CD mastering without tape or a sound studio!

 

Professional quality synthesizers such the Roland Super JV-1080 generate their output totally electronically, no acoustics are involved. Likewise, CD's contain no sound, just a digital representation that is converted to sound by an audio player.

MIDI controller software such as Cakewalk also do not deal in sounds, rather computer representations of how an "instrument" should be performed. Cakewalk can control all mixing operations normally done by a sound engineer in an acoustic studio.

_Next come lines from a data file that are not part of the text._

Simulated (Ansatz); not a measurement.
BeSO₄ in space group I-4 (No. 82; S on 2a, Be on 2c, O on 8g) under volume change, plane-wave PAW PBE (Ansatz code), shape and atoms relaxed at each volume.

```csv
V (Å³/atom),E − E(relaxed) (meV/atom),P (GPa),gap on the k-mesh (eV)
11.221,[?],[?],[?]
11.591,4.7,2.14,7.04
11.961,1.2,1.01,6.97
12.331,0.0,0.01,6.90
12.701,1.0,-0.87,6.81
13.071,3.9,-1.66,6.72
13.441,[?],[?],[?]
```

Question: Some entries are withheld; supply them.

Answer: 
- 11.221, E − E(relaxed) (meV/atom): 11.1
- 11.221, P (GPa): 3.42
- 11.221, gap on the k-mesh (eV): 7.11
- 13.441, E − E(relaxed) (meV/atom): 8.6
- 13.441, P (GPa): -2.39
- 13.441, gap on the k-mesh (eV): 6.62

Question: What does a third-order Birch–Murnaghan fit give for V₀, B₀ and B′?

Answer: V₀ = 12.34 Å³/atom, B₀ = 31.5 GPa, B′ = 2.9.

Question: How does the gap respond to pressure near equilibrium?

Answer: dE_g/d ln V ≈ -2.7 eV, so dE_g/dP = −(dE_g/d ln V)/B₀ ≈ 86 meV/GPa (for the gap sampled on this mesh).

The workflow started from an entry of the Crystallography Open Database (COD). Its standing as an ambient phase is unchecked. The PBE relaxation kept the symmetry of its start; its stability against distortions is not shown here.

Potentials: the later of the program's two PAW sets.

Given these, the highest quality master can be produced without ever actually involving sound! Acoustic energy (music you can hear) was only used to monitor the composition of Dream World, not in producing the CD!

 

A few technical notes

- The controlling computer was a Pentium 133 running Windows 95

- The Roland JV-1080 produces an analog output. This was captured using a carefully installed Ensoniq AudioPCI sound card within the same computer that is controlling the Roland. Everything was plugged into the same power strip and carefully cabled to avoid electrical noise. A well installed AudioPCI card has a very good audio to digital converter with very low noise.

- The digitized input was monitored and recorded as a WAV file with Cool Edit 96. This is a superior application for this purpose, optimizing volume levels of the wave files as they are recorded also keeps noise very low. Experimenting with the Roland;'s output level and input gain also is vital to low noise and low distortion.

- Adaptec Easy CD Creator was used to control a HP6020i CD burner which created the  master CD. It is absolutely vital that this master be written in disk-at-once mode.

- The master was then played in several environments. During composition head phones were used and with different audio systems, different instrument volumes were found desirable. Cakewalk was used to remix the various instruments and the process repeated until I was happy with the balance and volumes of each selection in different environments.

- Finally the "gold" master was taken to the production house along with the base artwork, also generated on the same computer!